@Golden: I find it super ironic how you are thinking of your religion in terms of being Gay or Bi, yet you do not think of your religion in regards to being a manwh*re, which last time I checked fornication is still against religion.
Sorry if this makes me sound anal but, it's the truth
.
Anyway in regards to your problem..I guess it's good you resolved it. You really should not ignore/avoid the problem embrace it. It is obvious a part you and a part of him like each other.
I was raised a catholic. I was baptized, first communion, confirmed, the whole shebang. My parents and family are against anything homo and taught me homosexuality was wrong. My family really didn't care if a person wasgay as long as they or anyone they knew associated themselves with homosexuals.
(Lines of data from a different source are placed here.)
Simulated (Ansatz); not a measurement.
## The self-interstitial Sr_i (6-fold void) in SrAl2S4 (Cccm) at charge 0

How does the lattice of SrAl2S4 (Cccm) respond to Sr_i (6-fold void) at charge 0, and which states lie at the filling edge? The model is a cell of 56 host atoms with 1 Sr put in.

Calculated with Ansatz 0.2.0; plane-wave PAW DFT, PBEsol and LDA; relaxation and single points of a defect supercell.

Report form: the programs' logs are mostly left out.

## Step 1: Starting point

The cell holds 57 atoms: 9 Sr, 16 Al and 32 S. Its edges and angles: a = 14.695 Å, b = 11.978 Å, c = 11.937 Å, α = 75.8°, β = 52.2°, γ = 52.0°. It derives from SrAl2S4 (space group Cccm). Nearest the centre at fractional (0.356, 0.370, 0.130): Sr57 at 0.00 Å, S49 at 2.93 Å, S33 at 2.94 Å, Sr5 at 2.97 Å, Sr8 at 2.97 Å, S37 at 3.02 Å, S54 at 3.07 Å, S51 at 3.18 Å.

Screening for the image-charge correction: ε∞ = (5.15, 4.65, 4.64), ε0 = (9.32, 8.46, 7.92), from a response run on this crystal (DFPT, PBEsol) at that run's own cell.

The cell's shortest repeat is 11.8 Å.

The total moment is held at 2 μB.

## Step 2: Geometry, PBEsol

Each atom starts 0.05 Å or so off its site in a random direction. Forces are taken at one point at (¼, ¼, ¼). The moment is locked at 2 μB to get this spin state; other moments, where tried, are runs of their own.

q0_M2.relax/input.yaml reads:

As I grew, I learned about the sheer hipocrisy of these practices and just found my own beliefs. I found out I was Bi after being curious about one guy. We then talked and I found out I really enjoyed his company. I guess I wanted physical at first but emotional just blossomed out of it.
Now my parents don't know I'm Bi but I always ask myself: Why do they need to know? Seriously, regardless of them knwing I'm still going to be the way I am. So why create potential problems between us now? Besides, regardless of their thoughts, I will kiss, f*ck, and date anyone I want.
I actually plan to tell them when I'm like in my 20s during college.
@Briankelley: Sounds like you have a strnger bond with the faraway guy and yu hope to raise the level of the relationship. Although since its long distance, maybe you are imagining how perfect life will be if you get to see him.
My Situation
So today, I went to [Jeremy]'s apartment and I felt really anxious and uncomfortable, beginning when I first saw him coming towards me to go to his apartment. Part of it was that he was with his brother who is 13. I felt really uncomfortable with other people knowing I was Bi. [Jeremy] was saying "Its fine. They understand, and don't care." So afterwards we went to his apartment and there was 2 of [Jeremy]'s female friends. I felt awkward because they ALSO knew about me. I knew they didn't care if I was bi, but still I had never told anyne besides [Jeremy] about this and I just felt uncomfortable. The point of the escapade was to meet [Jeremy]'s mom, whom was really nice. Then [Jeremy] and I went to his room. We went in and he closed the door behind him. We started talking about us and how I was nervous about this whole experience of coming over and meeting his family and his friends, which go to my school. So then he hugged me again, and I pushed him away. I just didn't feel right touching [Jeremy]. We started to kiss and then I kissed him and backed away, really nervous. I don't know why I was nervus. I guess because his friends were in the living room and us in the bedroom. I kept playing with my phone. He then took my phone and went on top of me, on top of his bed. Laying down, I kept saying "Get off", but I didn't want him to get off, but at the same time I did. He said I was cute and how we should take it further. So then his [hot] friend[she's a girl] came in and we went back to the living room because supposedly [Jeremy]'s Ex-boyfriend was going to come, and all this other drama. I was still feeling tense, I couldn't relax. [Jeremy]'s friends were on myspace and i told them to add me and stuff, and we were just talking. I was still feeling tense, even thugh everyone-[Jeremy]'s mom,brother, friends- were cool with me being Bi. So then I left and [Jeremy] told me he was falling to me to which I replied, "Yea I have t admit it too". He walked me to the street I was going to and then at the end asked me if I was going to kiss him goodbye or at least hug him goodbye. I said "I'm sorry,no..., but I'll hug you." I hugged him and left.
I guess the reason I was nervous was because all my life I constantly hear "gay/bi/lesbian is wrong!" and for people to accept me and me finally being myself was amazing. Also, I guess I was nervous because I had never done ANYTHING with a guy, and it just felt weird to be doing it. At this point, I'm confused at what I want.
@Everyone dealing with homophobic parents:
Watch the movie "
Prayers for Bobby" [It has been uploaded on Youtube]. It talks about a gay boy coming out and ultimately being bashed and unaccepted by his religious parents. They think it is wrong and they try and try to "cure" him...but..? What else happens? Watch it! haha It is REALLY good and I could relate to him, if I ever were to come out as being bi.
It will make you feel better if you've been put down, struggling to tell people about your orientation, and fear of your parent's thoughts if you were to "come out".